`The Baader Meinhof Complex' is an ambitious film, but it is not entirely clear just what those ambitions are. It covers a ten year period from the 1967 shooting of Benno Ohnesorg (the trigger for the extreme radicalisation of student protest in Germany at the time) through to the deaths of the first generation of the Red Army Faction (RAF) and the murder of Hans-Martin Schleyer in 1977. The period is very well captured and the accuracy of the whole production is outstanding. No major event in the ten year `careers' of Baader, Enslin, Meinhof, Meins et al is omitted and they are presented in a stylishly directed film with some excellent set pieces. The performances of all the main characters are excellent and convincing as far as they go. It is clear that a staggering amount of research has gone into the realisation of the film, the sets are accurate to the nth degree and, where possible, original locations have been used; the references to well known documentary photographs from the time are neatly integrated without feeling simply clever or knowing. But, in a curious way the need to present so 'accurately' the sequence of events actually hijacks the film's core, leaving one uncertain exactly what the film is meant to be. Is it intended to be a description of what took place? Or is it a study in the psychology of people who allow ideology to drive them into extreme actions?
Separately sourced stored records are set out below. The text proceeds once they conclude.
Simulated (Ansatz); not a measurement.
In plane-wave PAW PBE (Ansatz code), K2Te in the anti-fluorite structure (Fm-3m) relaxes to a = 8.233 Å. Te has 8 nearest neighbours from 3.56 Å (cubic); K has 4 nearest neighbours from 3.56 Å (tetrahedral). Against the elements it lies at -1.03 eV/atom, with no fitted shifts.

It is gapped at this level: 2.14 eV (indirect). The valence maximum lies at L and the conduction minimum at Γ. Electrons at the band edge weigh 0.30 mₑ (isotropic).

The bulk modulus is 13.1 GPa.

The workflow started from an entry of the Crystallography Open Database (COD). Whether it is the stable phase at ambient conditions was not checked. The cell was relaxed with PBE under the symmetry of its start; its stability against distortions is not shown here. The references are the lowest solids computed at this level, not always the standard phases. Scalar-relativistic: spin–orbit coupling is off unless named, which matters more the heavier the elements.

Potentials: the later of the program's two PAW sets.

In trying to give a comprehensive account of events the film inevitably has to gloss over some of the more interesting questions raised by those events. The RAF were political radicals and politically motivated terrorists, yet the ideology that underpinned their actions is only hinted at as a generalised anti-imperialist, anti-capitalist, anti-American and anti-Israeli stance, and one never quite knows how much that ideology is actually driving them, nor what forms of coherence it claims to have. Certain of the membership were well versed in radical left theory and their praxis was derived from such theories, so it is surely a flaw in the film that one doesn't ever really know quite what they thought they were achieving (however deluded or unrealistic it may have been). But most seriously of all the psychological portraits of the protagonists are not sufficiently penetrating. I would have liked to have been given more sense of how they decided on their actions rather than simply what those actions were. It is only after they are arrested and locked up at Stammheim prison that one starts to get inside them as complex characters. Any one of the central characters is worthy of a film in their own right and perhaps that would make for a more successful project, for example: tracing the role of her religious upbringing in Gudrun Enslin's moral certainty and sense of martyrdom; examining Andreas Baader's troubled and delinquent adolescence and how his oppositional nature played out in his later actions; how exactly did the considerably older Ulrike Meinhof go from respectable journalist to underground terrorist (in the film it seems both too inevitable and too easy a move)? A more basic criticism is that the historical accuracy of the project results in a plethora of minor characters appearing and disappearing throughout the film; I doubt that anyone without a secure knowledge of the subject will know who many of them are or what they are doing there.
Nevertheless it is a valuable film and one that is well worth watching, raising as it does a number of important questions about idealism, ideology, radicalism and radicalisation. But it leaves space perhaps for more complex and nuanced exploration of those very issues. There is, of course, a danger that this film might come to stand as a definitive analysis of its subject and it would be a shame if it deterred other film makers from going there. In the end despite it being a long film I was left feeling that it was too short to do justice to its subject matter.